Scientists have measured the recoil velocity from a cataclysmic collision between two black holes for the very first time.
Gravitational waves are ripples in space-time first proposed to exist by Albert Einstein, and detected for the first time in 2015. Another first came in 2019, when scientists picked up a gravitational wave signal resulting from a violent merger between vastly different sized black holes. The size imbalance caused the newborn black hole to ricochet off into the universe in a phenomenon known as a “natal kick.”
Now, astronomers have deciphered this gravitational wave signal, called GW190412, revealing that the collision caused the newly-merged black hole to shoot through space at more than 31 miles per second (50 kilometers per second) — fast enough to catapult it out of its original cluster of stars, researchers reported in the study, published on Sept. 9 in the journal Nature Astronomy.
“It’s a remarkable demonstration of what gravitational waves can do,” study co-author Koustav Chandra, an astrophysicist at Pennsylvania State University said in a statement.
Collision signals
When black holes careen toward one another they produce gravitational waves. But when one black hole is much more massive than the other, the gravitational waves produced look very different depending on the angle from which they are observed.

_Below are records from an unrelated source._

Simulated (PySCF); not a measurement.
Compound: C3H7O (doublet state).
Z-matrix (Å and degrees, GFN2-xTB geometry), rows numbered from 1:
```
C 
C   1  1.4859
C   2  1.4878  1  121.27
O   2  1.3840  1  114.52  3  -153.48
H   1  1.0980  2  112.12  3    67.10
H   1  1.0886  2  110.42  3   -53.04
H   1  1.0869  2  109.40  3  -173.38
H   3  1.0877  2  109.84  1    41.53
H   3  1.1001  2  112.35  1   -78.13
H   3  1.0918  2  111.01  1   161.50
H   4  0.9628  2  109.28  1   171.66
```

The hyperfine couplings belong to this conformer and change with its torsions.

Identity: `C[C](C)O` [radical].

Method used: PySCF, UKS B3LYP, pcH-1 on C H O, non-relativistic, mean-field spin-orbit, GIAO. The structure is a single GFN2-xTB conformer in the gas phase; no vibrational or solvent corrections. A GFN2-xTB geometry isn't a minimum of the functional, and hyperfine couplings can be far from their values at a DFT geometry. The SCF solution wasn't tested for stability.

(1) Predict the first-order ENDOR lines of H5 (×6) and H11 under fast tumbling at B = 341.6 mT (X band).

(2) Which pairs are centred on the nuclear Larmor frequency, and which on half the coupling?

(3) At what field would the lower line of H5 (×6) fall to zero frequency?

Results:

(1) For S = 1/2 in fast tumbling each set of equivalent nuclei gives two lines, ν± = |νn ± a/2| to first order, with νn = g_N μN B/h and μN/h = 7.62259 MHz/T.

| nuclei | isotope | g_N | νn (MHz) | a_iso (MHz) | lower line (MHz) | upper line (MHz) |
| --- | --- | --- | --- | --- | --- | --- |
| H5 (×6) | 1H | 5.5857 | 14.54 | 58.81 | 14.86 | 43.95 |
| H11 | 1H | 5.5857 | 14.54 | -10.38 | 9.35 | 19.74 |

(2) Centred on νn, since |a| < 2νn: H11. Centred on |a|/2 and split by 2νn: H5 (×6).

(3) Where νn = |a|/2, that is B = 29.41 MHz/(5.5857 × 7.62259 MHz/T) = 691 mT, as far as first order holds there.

By looking from different angles, researchers can find the direction of the kick. Then, the kick’s speed can be determined by measuring the mass ratio and spin of the two original black holes — information that can also be determined from studying gravitational waves.
If the recoil from the collision is strong enough to slingshot the merged black hole from its star cluster, this prevents this new black hole from subsequently merging with other black holes and potentially forming a supermassive black hole — which can be 100,000 to 50 billion times the mass of the sun. This makes understanding the speed and direction of kicks essential for tracking the formation of supermassive black holes.
In 2018, study co-author Juan Calderón Bustillo and his colleagues figured out exactly how to measure the natal kick based on these gravitational wave signals. But their model had to rely on simulations, as no black hole merger resulting in a recoil had been detected at that point.
Then, on April 12, 2019, the Advanced LIGO detectors in Louisiana and Washington State and the Virgo detector in Italy recorded the GW190412 picked up a signal resulting from two stellar-mass black holes merging: One 29.7 times as massive as the sun and the other 8.4 times as massive.
Despite taking place more than 2.4 billion light-years away from Earth, the researchers used two angles relative to Earth to determine where the kick sent the newborn black hole. It raced away from its birth site, likely a dense grouping of stars called a globular cluster, at an astonishing 111,600 miles per hour (179,600 kilometers per hour). This speed would be more than enough to enable it to escape the cluster and become a runaway black hole.
“This is one of the few phenomena in astrophysics where we’re not just detecting something,” Chandra said. “We’re reconstructing the full 3D motion of an object that’s billions of light-years away, using only ripples in spacetime.”
The team’s next steps will be to look for more black hole mergers to measure with both gravitational waves and visible light, a search that could yield deeper insights into how the cosmic monsters grow.